In 2020 the European Commission put forward a proposal to “ensure that parenthood, as established in one EU country, is recognized throughout the EU so that children maintain their rights in cross-border situations, in particular when their families travel or move within the EU.” When the Commission consulted associations and citizens, it stated that the initiative is not intended to harmonize national legislation for establishing parenthood.
Indeed, each Member State has national competence for establishing filiation. However, a recent decision of the European Court of Justice appears to circumvent Member State legislation, under the guise of freedom of movement within the EU, without blatantly requiring the Member States to establish filiation that it has no intention of recognizing.
This judgment concerns a case where two women got married under Spanish law – one Bulgarian and the other a resident of Gibraltar – and a child born in Spain, the country that issued the birth certificate registering both of them as mothers. According to Spanish law, a child cannot be issued Spanish nationality if neither of the parents is Spanish. On the other hand, Bulgarian law grants de facto Bulgarian citizenship if one of the parents has Bulgarian nationality. However, Bulgaria does not recognize same-sex marriages, therefore its administration could not issue the birth certificate. Hence the resulting imbroglio for establishing identity documents for the child. In its decision, the European Court ordered the Bulgarian authorities “to issue a Bulgarian identity card or passport, listing the child’s surname as indicated on the Spanish birth certificate, regardless of the dispute over establishing a new birth certificate”. The Court has declared that such a document, on its’ own or together with a document issued by the host Member State, must ensure “the child’s right to free movement, with each of his two mothers, whose status as parents of that child has been established by the host Member State”, (referring to the Directive https://eur-lex.europa.eu/LexUriServ/LexUriServ.do?uri=OJ:L:2004:229:0035:0048:fr:PDF on the right of EU citizens and their family members to move and reside freely throughout the territory).

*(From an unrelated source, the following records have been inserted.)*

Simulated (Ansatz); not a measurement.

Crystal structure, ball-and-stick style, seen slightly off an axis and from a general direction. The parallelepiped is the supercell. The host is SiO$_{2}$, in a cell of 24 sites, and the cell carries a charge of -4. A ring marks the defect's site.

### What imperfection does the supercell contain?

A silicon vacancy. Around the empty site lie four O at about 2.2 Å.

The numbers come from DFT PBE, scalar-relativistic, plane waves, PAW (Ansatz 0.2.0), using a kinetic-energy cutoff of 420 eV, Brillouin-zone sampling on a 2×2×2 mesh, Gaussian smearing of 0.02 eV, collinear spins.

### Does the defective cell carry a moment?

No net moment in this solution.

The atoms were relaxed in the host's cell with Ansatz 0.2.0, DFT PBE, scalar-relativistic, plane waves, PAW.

Currently, since Member States retain national authority for establishing filiation, it is crucial that these disputes be assessed on a case-by-case basis.
Alliance VITA issued a recommendation, as an answer to the consultation of the European Commission, to warn against systematically recognizing filiations within the EU while maintaining the principle of subsidiarity for Member States in this matter. Such practices could put children in increasing jeopardy due to the acceleration in the reproductive business and the risk of human trafficking.
“It is also important to pay particular attention to the serious dangers of surrogacy regarding the child’s best interests and the violation of women’s fundamental human rights, especially by manipulation. Systematically imposing the recognition of surrogate parenthood by the EU vis-à-vis a Member State, whether that parenthood was initially recognized in another Member State or in a third country, would de facto result in encouraging and legally accepting surrogacy, in spite of the serious violations of fundamental rights inherent in this practice”.
The Commission is expected to decide on this initiative in the third term of 2022. Thus, Member States should be vigilant to ensure that the future proposal guarantee the respect for the principle of subsidiarity regarding the exclusive competence of the Member States to define marriage and parenthood.